NOLAN FINLEY

Finley: Ferguson's future is Detroit's past

Nolan Finley
The Detroit News

Justice isn't achieved by burning down a city. All that comes from torching a community in the name of justice is ... Detroit.

Ferguson, Missouri, can see its future by looking at Detroit's past. It's been nearly 50 years since angry, black Detroiters set fire to their city to express their frustration with a system that was stacked against them. And Detroit still hasn't recovered. The acceleration of abandonment and blight triggered by the 1967 riot is only now being confronted.

In the years after the riot, Detroit moved rapidly from an integrated community to the most segregated city in America.

It lost its white middle class, and also its small businesses, and ultimately its larger ones. A collapsing tax base destroyed city services. A concentration of high-poverty students and shrinking resources laid waste to a school system that once offered salvation to African-American children. And then the black middle class fled.

Investors wrote off Detroit as hopeless. While the suburbs grew and flourished, the core city withered and nearly died. It became a predominately poor, mostly black city with too many social problems and too little resources to solve them.

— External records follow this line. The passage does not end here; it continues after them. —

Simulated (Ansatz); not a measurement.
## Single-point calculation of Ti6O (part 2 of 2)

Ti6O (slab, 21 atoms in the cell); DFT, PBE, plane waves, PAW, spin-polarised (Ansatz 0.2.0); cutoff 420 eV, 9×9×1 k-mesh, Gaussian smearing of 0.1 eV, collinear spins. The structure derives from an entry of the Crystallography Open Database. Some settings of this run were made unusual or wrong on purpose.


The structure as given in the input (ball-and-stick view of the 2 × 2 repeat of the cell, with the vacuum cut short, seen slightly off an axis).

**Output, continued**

It's hard to imagine Ferguson will fare any better than Detroit.

Like the Motor City in the '60s, Ferguson has been transitioning from a majority white to a majority black population over the past 25 years. It's now two-thirds African-American.

And also like Detroit of that era, the structures of government haven't kept pace. Just three of the 53 officers on the Ferguson police force are black, and even before the fatal shooting of a black teenager by a white cop, there was tension between the community and police.

Detroit's riot was sparked by a raid on an after-hours blind pig. Ferguson's came in reaction to a grand jury's decision not to issue charges against Darren Wilson, the cop who shot Michael Brown.

Detroit's rampage was spontaneous. Ferguson's less so. The town of 21,000 outside of St. Louis has been flooded since the August shooting with anarchists and outside agitators who have been plotting their response to the grand jury announcement for weeks.

But in both cities, failure to get ahead of resentment and inequities, ignoring the divisions that develop as the racial makeup of communities change and maintaining a police force with little understanding of the people it is supposed to serve and protect provided the fuel for the explosions.

Now, Ferguson's business district is smoking, its streets are filled with angry protesters and Al Sharpton has moved his circus into town.

Worse, the name Ferguson is synonymous with racial discord. As Detroit showed, that's not an easy mark to erase.

And just like in Detroit, the people who will suffer the most in Ferguson are the impoverished African-Americans who won't be able to escape the city when it becomes unlivable.

That's what happens when people think they can find justice by striking a match.